The Story
Why it exists.
The beginning
In 2011, Thierry Mugler launched Le Goût du Parfum, a project that took four of the house's most iconic fragrances and reinterpreted them through the lens of gourmet cuisine. The brief was simple and strange: what if perfume tasted like something? Chef Helène Darroze, one of France's most celebrated culinary voices, was brought in to create recipes that would accompany the collection. Alien, already the house's solar goddess, jasmine sambac, cashmere wood, white amber, was reimagined with a gourmand soul. The caramel wasn't an accident or an afterthought. It was the point. Dominique Ropion and Laurent Bruyere, the same hands behind the original Alien, understood that adding sweetness to Alien wasn't dilution. It was translation.

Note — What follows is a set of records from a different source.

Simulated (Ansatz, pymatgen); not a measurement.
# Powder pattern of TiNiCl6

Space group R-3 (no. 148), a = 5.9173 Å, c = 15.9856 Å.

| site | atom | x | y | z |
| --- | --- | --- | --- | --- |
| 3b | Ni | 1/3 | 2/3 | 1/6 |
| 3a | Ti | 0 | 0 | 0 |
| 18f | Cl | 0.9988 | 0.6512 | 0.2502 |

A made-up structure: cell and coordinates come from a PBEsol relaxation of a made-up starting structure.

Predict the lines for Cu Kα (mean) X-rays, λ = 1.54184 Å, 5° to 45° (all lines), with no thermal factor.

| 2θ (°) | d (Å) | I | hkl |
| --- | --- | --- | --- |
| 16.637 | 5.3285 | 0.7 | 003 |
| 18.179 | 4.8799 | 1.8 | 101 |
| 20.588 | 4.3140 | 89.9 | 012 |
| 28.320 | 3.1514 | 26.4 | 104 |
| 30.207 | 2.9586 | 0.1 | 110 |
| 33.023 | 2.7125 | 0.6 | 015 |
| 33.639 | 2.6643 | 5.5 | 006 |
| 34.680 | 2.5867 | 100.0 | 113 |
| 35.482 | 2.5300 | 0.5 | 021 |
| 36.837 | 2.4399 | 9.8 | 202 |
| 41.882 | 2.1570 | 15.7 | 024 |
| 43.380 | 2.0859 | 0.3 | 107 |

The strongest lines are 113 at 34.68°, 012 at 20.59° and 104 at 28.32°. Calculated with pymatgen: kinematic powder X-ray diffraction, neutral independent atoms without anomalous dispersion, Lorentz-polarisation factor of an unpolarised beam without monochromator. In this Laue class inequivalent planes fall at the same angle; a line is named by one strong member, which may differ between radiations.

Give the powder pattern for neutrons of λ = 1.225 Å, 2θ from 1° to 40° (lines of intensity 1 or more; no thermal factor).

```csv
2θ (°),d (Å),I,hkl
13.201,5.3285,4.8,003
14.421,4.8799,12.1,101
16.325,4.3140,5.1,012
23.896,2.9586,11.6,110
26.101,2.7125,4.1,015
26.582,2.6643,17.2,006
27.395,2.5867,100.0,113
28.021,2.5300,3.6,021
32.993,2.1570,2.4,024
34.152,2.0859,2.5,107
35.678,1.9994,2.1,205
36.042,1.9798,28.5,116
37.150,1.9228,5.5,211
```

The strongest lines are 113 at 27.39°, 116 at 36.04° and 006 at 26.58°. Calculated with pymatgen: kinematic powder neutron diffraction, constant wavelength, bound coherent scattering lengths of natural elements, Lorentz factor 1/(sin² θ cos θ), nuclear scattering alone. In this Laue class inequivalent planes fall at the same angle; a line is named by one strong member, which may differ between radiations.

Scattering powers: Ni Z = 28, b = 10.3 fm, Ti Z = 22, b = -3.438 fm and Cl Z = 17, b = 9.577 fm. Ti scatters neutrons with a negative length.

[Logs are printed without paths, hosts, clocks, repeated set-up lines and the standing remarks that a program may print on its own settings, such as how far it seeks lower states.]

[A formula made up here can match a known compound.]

The caramel in question isn't the simple sugar kind. It's salted butter caramel, the kind that pools at the bottom of a crème brûlée, the kind that takes time and attention to get right. Mugler's perfumers wrapped this around jasmine sambac, the same indolic, camphoraceous jasmine that makes Alien's opening so distinctly itself. Together, they create something that sits between floral and edible without fully belonging to either. The cashmere wood (cashmeran) softens the transition, giving the jasmine somewhere warm to land without losing its animal edge. White amber anchors the whole thing, the final note that makes everything feel close, resinous, almost sticky on the skin.
The evolution
The opening is jasmine first, then caramel, but not in the way you'd expect. The jasmine hits with its indolic edge, the slightly animal, slightly camphorated quality that makes sambac jasmine smell like something alive rather than something decorative. The caramel arrives simultaneously, but it's the salted, almost savory kind. Butter and salt and sweetness all at once. For the first hour, these two notes exist in tension, jasmine pulling carnally, caramel pulling toward the kitchen. Neither wins. Then the cashmere wood arrives, soft and close, and the jasmine begins to recede. It's not a dramatic hand-off. More like the jasmine is being wrapped, cushioned, held. The white amber comes last, hours in, when the caramel has deepened and the jasmine has softened into something quiet and warm. The drydown is skin-warm white amber with a ghost of salted caramel, and it lasts. On most skin, ten hours minimum. On fabric, it stays for days.
Cultural impact
The Taste of Fragrance project was a brief, singular moment in Mugler's history, a chance to taste what a fragrance smelled like. Alien's edition was the caramel one, the sweetest and most edible of the four. It was limited. It was discontinued. It's now a collector's piece for those who caught it.